3 Things My 5-Year-Old Cousin Taught Me About Entrepreneurship
When my first startup went out of business, I was both emotionally and physically distraught. Burned out and unmotivated, I decided that I wanted to devote a few weeks to visit family before taking my next plunge into entrepreneurship.
During my time off, I was frequently in charge of looking after my 5-year-old cousin. Given that it was the first time I'd spent a significant amount of time with a child, I couldn’t help but wish that I could act like a 5-year-old myself in certain situations when running my business.
While running your startup like a kid 24/7 is not the best strategy to take, there are some moments where acting like a child is actually a smart thing to do. Here are three lessons I learned from my 5-year-old cousin about running my business:
1. Learn To push past "no."
Children are the best salespeople in the world. Unlike adults, they have no fear of rejection. Tell a toddler "no" to ice cream, and the kid will come back to you with ten more requests until you finally give in.
Imagine if more of us could adopt this mentality when going after our first customers, pitching for investment, or recruiting top talent. The best salespeople I’ve seen are the ones who don’t take no for an answer. They may adjust their strategy, or get creative with their product offering, but they don’t move away from their final target.
It’s as if they still have the same stubborn mentality that children do. The surprising thing is that even as an adult, this works. Most people won’t keep pushing for the big sale. They'll give up on starting a business because they can’t get capital, and will settle for subpar talent. But the best of the best, the Jobs, Zuckerbergs, and Musks of the world, still keep that kid-like resiliency, and that’s why they’re the ones who change the world.
2. Move past failure.
One of the things my cousin taught me that helped me overcome my first startup failure was his ability to get over problems so fast. One minute, he was crying about his toy car breaking, and the next minute we were playing soccer and he was smiling cheek to cheek.
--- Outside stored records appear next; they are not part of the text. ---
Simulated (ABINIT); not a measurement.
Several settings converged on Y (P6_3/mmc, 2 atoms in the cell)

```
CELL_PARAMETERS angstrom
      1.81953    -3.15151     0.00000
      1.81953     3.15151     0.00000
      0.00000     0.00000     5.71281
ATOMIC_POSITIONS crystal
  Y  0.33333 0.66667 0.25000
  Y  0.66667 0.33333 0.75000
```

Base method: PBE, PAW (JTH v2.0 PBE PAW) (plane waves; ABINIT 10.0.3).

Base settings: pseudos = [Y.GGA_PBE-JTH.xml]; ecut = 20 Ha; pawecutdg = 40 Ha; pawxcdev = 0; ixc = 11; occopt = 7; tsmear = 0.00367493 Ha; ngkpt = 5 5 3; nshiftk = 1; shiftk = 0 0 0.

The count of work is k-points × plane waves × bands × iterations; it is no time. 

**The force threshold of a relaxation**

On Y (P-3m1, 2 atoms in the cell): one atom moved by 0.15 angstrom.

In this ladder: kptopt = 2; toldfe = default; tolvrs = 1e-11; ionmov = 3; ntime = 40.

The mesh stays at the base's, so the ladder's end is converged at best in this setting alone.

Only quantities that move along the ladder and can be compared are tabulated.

For many business owners, the thought of failure is a nightmare. Facing friends, family, and peers, and telling them you failed is unacceptable. In reality, though, failure is just a part of the journey. No one displays this more than children. Since everything is new to them, they mess up all the time. And while they might cry for a little bit, in a few minutes they're up and ready to try again.
If we, as entrepreneurs, could stop worrying about falling on our faces once in a while, how much more would we accomplish? Would we take more risks? Handle adversity better? Have happier careers?
For me, the answer is an absolute yes. Nowadays, I care less about failing and more about taking smarter risks. I realize that going out of business sucks, but it’s not the end of the world. I just brush the dirt off and get up again. If a kid can do it, so can I.
3. Network like a pro.
When I took my cousin to the playground, I saw some of the best networking of my life. Little kids were playing basketball, swinging or flying on the monkey bars, and he jumped in as though he'd known them for years. Instantly, he was striking up conversations and playing games for hours. By the time he left, his mom had exchanged contact information with ten other parents. Not bad, little cuz.
Have you ever been to a conference and seen somebody who looks like he or she knows every person there? Without any effort, such people strike up conversations, and by the time they leave it looks as though they've gotten every single person’s business card at the event. These people don’t believe in "strangers." To them, everyone is a friend and a potential connection. As we get older, we begin to overthink the networking process. We worry about how people will view us, imagine the worst and as a result hold ourselves back.
Children don’t think as much, and as a result they are the best networkers out there. The message: Find one to mentor or, even better, let him/her mentor you.